Discerning the Birds: Week #8, 7/29/20

 In CSA Newsletter

Sitting around a fire the other evening with some farm friends (social distancing of course!), we were talking about seasons and how we feel the rhythms and pulses of the natural world around us.

For one friend, the visual changes are what strike her most. The white and brown March times that bleed into the peeking greens of April into the exploding of vibrant greens in May and June to the yellowing green of the later summer and into the browning of fall.

Mike talked about weather and weather patterns as the way he feels connected to the natural world. (He fancies himself an amateur meteorologist 😉 He checks the radar and weather forecast constantly, and feels these patterns tug on him as he plans his tasks and days around what the sky is doing.

Sounds connect me most to the natural world and the rhythm of the seasons. Particularly birds.

In late February I hear the first red winged black bird calls, sometimes horned larks, and I know it’s time to fire up the greenhouse.

In March, the sandhills start flying through and robins begin their constant singing.

I brace for the Rufus Breasted Towhee in May, and its constant singing of “Drink Your Tea!”. All day long I will have that mnemonic stuck in my head.

The iPod that is constantly on shuffle in our packing shed has audio tracks of about 250 birds that can be heard in Wisconsin. For years, the bird calls have been a source of surprise and entertainment. Volunteers try to guess them; and always at least once a season, someone thinks a live bird is caught in the shed until they hear the calm, narrator’s voice over the stereo, identifying the call.

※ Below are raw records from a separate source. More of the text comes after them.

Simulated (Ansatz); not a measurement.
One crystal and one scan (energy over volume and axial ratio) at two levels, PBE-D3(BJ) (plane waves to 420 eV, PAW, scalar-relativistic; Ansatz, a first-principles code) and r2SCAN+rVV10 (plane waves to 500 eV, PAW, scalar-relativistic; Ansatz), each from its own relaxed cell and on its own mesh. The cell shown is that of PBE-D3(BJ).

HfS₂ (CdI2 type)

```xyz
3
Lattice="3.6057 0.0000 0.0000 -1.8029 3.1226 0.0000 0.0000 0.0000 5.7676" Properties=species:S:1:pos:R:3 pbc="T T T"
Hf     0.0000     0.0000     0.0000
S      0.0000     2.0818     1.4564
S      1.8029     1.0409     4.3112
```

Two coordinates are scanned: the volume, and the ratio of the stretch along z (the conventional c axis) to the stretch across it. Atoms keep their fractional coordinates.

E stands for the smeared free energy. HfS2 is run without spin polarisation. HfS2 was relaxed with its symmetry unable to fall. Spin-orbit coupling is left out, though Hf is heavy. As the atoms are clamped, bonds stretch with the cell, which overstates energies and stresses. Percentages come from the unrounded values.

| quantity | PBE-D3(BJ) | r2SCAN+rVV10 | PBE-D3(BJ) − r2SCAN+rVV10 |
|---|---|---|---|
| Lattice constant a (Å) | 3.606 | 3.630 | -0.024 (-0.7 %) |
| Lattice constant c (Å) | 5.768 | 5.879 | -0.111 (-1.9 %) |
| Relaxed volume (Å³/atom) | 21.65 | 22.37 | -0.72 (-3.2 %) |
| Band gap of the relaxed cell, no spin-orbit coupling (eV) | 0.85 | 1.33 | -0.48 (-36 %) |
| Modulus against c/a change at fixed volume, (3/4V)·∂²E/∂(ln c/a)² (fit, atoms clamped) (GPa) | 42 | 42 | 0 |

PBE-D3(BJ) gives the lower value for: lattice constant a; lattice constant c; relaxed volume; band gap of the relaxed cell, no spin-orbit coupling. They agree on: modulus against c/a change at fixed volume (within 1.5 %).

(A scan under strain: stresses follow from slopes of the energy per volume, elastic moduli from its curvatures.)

The most common birds we hear on the farm are song sparrows, robins, kill deer, chickadees, gold finches, and red-winged black birds. Often the calls of these birds create the default background noise of the fields. Now that I know all these calls, it frees me up to hear the other songs, the different, less common sounds in the fields.  To discover what other birds make their ways through our farm spaces… I delight in these discoveries. The whole crew knows if I hear a bobolink, oriole, catbird, hermit thrush, chipping sparrow, etc… I’m gonna get excited.

If you’ve never tried to identify birds by their songs before, I highly recommend it! Learning even just one bird call can turn your brain to listen to your outside world in a different way.  There is a whole audio scape outside of us, pulsing, singing, calling all the time. When we learn to discern it, the natural world seems a little more magical and definitely more full.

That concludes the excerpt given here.